Sunday, November 16, 2014

Shedding Another Mystery

After World War II, the mechanical industry underwent a transition. Before the war, there wasn’t much of a distinction between companies making pencils as writing instruments and those which manufactured pencils intended as promotional giveaways. In general, companies just turned out pencils, some better than others, and if a customer wanted pencils made with an advertising slogan on them, the companies would gladly oblige.

Postwar, there was a much brighter line. Companies tended to specialize more, with some turning out mechanical pencils intended to be sold as quality writing instruments, while others were devoted almost entirely to making advertising pencils. Usually, the mechanisms inside these pencils were cheap nose-drive screw mechanisms, and since they were cheaply made, they haven’t yet attracted broad collector interest. Values of advertising pencils are usually driven by what is advertised on them rather than what who made the pencil itself.

Although there was a proliferation of advertising specialty companies proliferated beginning in the late 1940s, very few of the dozens of new trade names under which advertisers were sold actually made the pencils themselves. An established company, such as Brown & Bigelow or Ritepoint, would supply generic pencils to an advertising specialty company, which would then screen print the customer’s advertising on to customers.
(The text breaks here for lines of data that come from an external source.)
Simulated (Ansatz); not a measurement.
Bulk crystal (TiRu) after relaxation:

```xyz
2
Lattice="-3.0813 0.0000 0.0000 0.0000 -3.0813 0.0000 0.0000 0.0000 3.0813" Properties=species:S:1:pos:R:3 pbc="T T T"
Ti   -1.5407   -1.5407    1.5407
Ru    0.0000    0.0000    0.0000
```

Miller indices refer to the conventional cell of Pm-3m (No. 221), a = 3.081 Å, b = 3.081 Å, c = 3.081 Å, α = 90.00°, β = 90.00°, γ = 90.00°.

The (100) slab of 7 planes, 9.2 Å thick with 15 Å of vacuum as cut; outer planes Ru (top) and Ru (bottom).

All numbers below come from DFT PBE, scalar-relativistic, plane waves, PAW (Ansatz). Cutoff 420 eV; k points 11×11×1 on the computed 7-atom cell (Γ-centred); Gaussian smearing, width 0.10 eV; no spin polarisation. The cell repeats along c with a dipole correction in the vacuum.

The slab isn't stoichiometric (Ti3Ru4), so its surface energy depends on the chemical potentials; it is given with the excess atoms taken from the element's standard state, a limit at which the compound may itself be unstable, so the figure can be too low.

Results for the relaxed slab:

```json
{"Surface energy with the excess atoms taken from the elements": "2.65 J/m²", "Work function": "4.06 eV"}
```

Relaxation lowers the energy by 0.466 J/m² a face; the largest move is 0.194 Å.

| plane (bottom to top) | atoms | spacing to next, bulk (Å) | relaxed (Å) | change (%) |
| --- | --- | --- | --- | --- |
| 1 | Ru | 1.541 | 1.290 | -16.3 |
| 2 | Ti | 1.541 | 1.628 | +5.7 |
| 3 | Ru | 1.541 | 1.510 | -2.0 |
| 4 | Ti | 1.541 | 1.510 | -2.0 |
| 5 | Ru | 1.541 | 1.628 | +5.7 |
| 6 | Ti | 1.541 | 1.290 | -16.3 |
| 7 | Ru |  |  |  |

Not much has been written about these connections to date. Since interest in these is starting to take off and I’ve got piles of these pencils evidencing these connections, I’m going to start throwing out there what I’ve been able to figure out about these so far.  For starters, take these:


"Shedd-Brown" pencils turn up every so often, and on most of them, there’s no outward indication that there was no Shedd-Brown Company that actually made pencils . . .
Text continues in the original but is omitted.